Mexico has become the deadliest place in the world for environmental and land defense activists, according to a global survey released Wednesday, and the Yaqui Indigenous people of northern Mexico are still mourning the killing of water-defense leader Tomás Rojo found dead in June 2021.
The murder of Indigenous land defenders often conjures up images of Amazon activists killed deep in the jungle — and Colombia and Brazil still account for many of the deaths. But according to a report by the nongovernmental group Global Witness, Mexico saw 54 activists killed in 2021, compared to 33 in Colombia and 26 in Brazil. The group recorded the deaths of 200 activists worldwide in 2021.
Latin America accounted for over two-thirds of those slayings — often of the bravest and most well-respected people in their communities.
That was the case with Tómas Rojo, who authorities claim was killed by a local drug gang that wanted the money the Yaquis sometimes earn by collecting tolls at informal highway checkpoints.

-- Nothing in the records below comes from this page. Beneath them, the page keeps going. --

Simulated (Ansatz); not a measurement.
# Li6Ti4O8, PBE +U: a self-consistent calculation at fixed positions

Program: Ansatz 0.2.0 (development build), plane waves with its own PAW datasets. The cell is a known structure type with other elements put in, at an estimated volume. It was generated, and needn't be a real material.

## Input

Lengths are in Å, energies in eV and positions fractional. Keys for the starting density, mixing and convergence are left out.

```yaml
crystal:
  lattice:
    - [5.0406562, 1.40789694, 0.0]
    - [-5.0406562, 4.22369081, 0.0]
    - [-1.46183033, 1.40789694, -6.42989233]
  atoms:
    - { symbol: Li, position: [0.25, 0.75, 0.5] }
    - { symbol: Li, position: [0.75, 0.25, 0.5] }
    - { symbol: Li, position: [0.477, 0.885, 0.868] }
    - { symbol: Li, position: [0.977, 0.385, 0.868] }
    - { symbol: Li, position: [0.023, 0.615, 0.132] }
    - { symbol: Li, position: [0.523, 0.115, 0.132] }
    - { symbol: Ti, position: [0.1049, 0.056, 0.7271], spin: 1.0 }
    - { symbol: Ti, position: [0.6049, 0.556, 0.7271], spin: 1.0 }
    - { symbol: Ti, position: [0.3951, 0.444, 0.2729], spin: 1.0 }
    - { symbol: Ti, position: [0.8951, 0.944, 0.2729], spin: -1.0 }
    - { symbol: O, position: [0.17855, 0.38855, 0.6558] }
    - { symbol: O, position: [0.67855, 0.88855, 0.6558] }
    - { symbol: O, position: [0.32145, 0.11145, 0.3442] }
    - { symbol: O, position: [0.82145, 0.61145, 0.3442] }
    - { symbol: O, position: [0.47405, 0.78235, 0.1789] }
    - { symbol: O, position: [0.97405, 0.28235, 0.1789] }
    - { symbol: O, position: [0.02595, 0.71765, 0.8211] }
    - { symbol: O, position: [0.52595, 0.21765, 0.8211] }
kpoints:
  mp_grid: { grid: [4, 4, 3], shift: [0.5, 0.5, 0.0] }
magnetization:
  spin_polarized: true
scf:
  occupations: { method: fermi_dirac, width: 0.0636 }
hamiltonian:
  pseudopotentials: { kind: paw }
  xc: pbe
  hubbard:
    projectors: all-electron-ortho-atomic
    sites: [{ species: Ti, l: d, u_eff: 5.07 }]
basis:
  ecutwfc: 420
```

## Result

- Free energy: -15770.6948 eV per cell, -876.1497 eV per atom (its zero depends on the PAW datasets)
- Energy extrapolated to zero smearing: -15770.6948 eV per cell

Between 2010, when state authorities built a pipeline to siphon off the Yaquis’ water for use in the state capital, Hermosillo, to 2020, Rojo led a series of demonstrations and acts of civil disobedience, including a months-long intermittent blockade of the state’s main highway, which caused millions in losses for businesses and industry.
People who knew Rojo don’t believe the toll money theory: They say he was killed by the powerful interests that stand to profit from the Yaquis’ land and water rights in the northern border state of Sonora, across the border from Arizona.
“Tomás demonstrated his capacity as a natural leader. He was a descendent of warriors,” said Fernando Jiménez, who fought alongside Rojo in a movement to defend the tribe’s water after the government built a dam to divert Yaqui water to rapidly growing Hermosillo in 2010.
Rojo’s body was found half-buried near Vicam, nearly three weeks after he disappeared. He was initially identified by a red neckerchief he had been wearing when he left home.
Rojo was a descendent of Tetabiate, a Yaqui leader killed in a 1901 battle with the government, which deported the surviving Yaquis to work in slave-like conditions on henequen plantations in far-away Yucatan. The last battle against the Yaquis was fought in 1927, and included the government using airplanes against warriors still armed mostly with bows and arrows.
In 2014, Sonora state authorities tried to arrest Rojo and Jiménez on what Yaqui leaders consider trumped-up charges of kidnapping — that were later dismissed; Rojo avoided capture and fled to Mexico City, but Jiménez was jailed in the state capital in Hermosillo. The two kept the movement alive by speaking in Yaqui language in prison telephone calls.
“In prison, they made you speak Spanish,” recalls Jiménez. “They didn’t want me to speak my native language because they wanted to know what I was saying.”
The Yaquis are the legal owners of at least half the water in the river basin that bears their name and which they have defended through nearly five centuries of massacres and extermination. But they have seen much of their water redirected to feed burgeoning industries and projects to plant vineyards and avocados in the desert.
President Andrés Manuel López Obrador last month apologized to the Yaquis for past abuses and promised a series of infrastructure programs to improve their lives. But López Obrador has refused to stop the siphoning off of their water, though the director of the local water district, Humberto Borbón, says it is “100% illegal” and court rulings have backed the Yaquis’ position.
The Yaquis find themselves at the center of a perfect storm: Everybody from Mexican drug cartels to water-hungry lithium mines covet their land. But they themselves live in poverty and often don’t even have running water in their homes.
César Cota, a bricklayer and farmer who worked alongside Tomás Rojo, sat beside the Yaqui River — now just a dry gully — and recounted 500 years of Yaqui struggle.
Near his home, in the village of Cocorit, Yaqui warriors confronted Spanish conquistador Diego de Guzman in 1533.
“Our ancestors drew a line in the dirt and said, ‘If you cross this, you’ll be at war with us,’” Cota said. “Since then, we haven’t stopped fighting. By now, in 2022, we shouldn’t have to still be fighting.”
Cota said the river was crucial to the Yaquis. When it flowed regularly, sturdy reeds grew on its banks which the Yaqui used to build everything from houses to funeral biers.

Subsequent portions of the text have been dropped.